Adam Park said he has had calls from a number of people asking what the city’s position is on the proposal for a manufacturing and warehouse zone tied to the airport and future technology zone development. That phase one proposal had the most near term potential.
“We don’t have anything to react to,” Park said.
The latest interest in the 2010 story started with a May 13 cover story in the The New American , which is affiliated with the John Birch Society. The article, “China: The New Investment Savior,” by William F. Jasper, is an expanded rewrite of my story, adding many of themes that show up in the blog stories that have generated a flurry of e-mails and calls.
A year ago today I was at a reception in Beijing co-hosted by Republican Gov. Butch Otter and then-U.S. Ambassador Jon Huntsman promoting Idaho business and products to Chinese investors. Today Huntsman is running for the Republican nomination for President and Otter is preparing for another trade mission, this time to Mexico and South America.
China’s leader, Hu Jintao has visited the U.S. and relations between the two countries remains an enigma. But the fear of China’s influence and power has grown dramatically in the last year.
Early this year I visited Colima, Mexico, a large rural community only an hour from Mexico’s largest port on the Pacific, Manzanillo. Modelo was building a $1.5 billion brewery. The brewery will have a capacity to brew 30 million hectoliters of Corona and may employ as many as 5,000 people.
All of this is for export to Asia, the next big market. That will have a profound effect on what is grown in the region, its economy and its environment.
China’s markets and its bold entrepreneurial efforts have the potential to reshape the world like U.S. companies did in the 20th Century.
The political, cultural and environmental impacts will be dramatic. Read William Cronon’s “Nature’s Metropolis,” which analyzes how the needs and desires of Chicago entrepreneurs shaped the American West and steered its development in the 19th Century.
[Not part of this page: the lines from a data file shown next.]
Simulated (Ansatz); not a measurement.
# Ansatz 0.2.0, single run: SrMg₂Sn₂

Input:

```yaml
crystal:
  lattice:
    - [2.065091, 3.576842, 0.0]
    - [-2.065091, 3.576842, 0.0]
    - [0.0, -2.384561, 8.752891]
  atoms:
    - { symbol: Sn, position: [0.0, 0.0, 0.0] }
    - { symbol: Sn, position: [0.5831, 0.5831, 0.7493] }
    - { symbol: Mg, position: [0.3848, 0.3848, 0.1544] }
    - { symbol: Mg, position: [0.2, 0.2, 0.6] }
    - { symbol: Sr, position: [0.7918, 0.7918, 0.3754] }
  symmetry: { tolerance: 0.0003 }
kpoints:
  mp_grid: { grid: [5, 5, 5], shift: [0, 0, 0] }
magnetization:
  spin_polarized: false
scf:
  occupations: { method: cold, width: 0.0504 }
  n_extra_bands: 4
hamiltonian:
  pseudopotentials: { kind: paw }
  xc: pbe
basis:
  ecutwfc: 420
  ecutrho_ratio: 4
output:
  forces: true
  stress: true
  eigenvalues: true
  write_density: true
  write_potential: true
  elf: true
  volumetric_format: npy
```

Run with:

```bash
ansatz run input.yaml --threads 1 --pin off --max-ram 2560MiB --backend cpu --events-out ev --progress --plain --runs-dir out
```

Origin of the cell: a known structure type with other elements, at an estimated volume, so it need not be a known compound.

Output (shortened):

“However we draw the boundary between the abstraction called city and the abstraction called country, we must understand that all people, rural or urban, share with each other and with all other living and unliving things a single earthly home, which we identify as the abstraction we call nature,” Cronon, a University of Wisconsin historian wrote in the 1991 book.
No matter the risks, the opportunities or the implications, this shared reality can’t be ignored.